She says:  'It has been pretty exciting for the last few weeks. I first realised that we might have it on June 18th when I saw some plots from the Higgs group which showed that the small signal we saw last year was seen again in this year's data. We were then under great pressure to confirm this before the big particle physics conference of the year in Melbourne, starting July 4th. In fact we had only analysed about half of the new data- analysis takes some time. The Higgs is hard to see because it decays quickly. We decided to concentrate on two of its decay modes- Higgs to two photons and Higgs to two Z bosons. These are the cleanest channels. By June 26th the signal had got even stronger and we were getting pretty excited- but we did not know whether our findings were confirmed by the other experimental collaboration CMS. I went to a mini-workshop in Cyprus from June 26th-28th where members of both collaborations were present but we had all been sworn to secrecy. Nobody broke this, but there was something about the happy expressions which made me confident.

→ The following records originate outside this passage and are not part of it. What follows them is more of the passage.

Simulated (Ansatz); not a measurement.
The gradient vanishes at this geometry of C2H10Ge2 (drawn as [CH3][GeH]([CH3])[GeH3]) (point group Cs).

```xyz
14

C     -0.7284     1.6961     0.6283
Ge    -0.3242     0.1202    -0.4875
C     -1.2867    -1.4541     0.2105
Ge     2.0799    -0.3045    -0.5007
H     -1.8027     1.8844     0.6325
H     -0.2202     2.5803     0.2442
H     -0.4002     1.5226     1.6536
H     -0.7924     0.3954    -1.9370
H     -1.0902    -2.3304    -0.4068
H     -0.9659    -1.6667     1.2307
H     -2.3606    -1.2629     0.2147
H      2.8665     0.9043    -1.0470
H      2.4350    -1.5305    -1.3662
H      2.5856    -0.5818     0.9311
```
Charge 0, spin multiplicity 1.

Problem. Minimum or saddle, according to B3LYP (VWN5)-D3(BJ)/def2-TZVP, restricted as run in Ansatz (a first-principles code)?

I was having dinner with friends on the night of June 30th when I received notification though my phone that our results had reached the required statistical significance for a discovery- but still we were not allowed to say anything until the morning of July 4th when an official announcement would be made by both collaborations from CERN and broadcast directly to the Melbourne conference. That morning the lecture theatre in the Denys Wilkinson Building, Keble Rd was packed at 8am to hear the live broadcast. Spontaneous applause broke out as the evidence was revealed to be equally strong in both experiments.

This is a discovery because it has a statistical significance (called 5 sigma significance) such that there is only a one in a million chance that the signal could be generated randomly. Secondly because the signal is seen by two independent experiments ATLAS and CMS which agree on the significance of their signals and on the mass of the Higgs Boson- 126GeV or 134 times the mass of a proton.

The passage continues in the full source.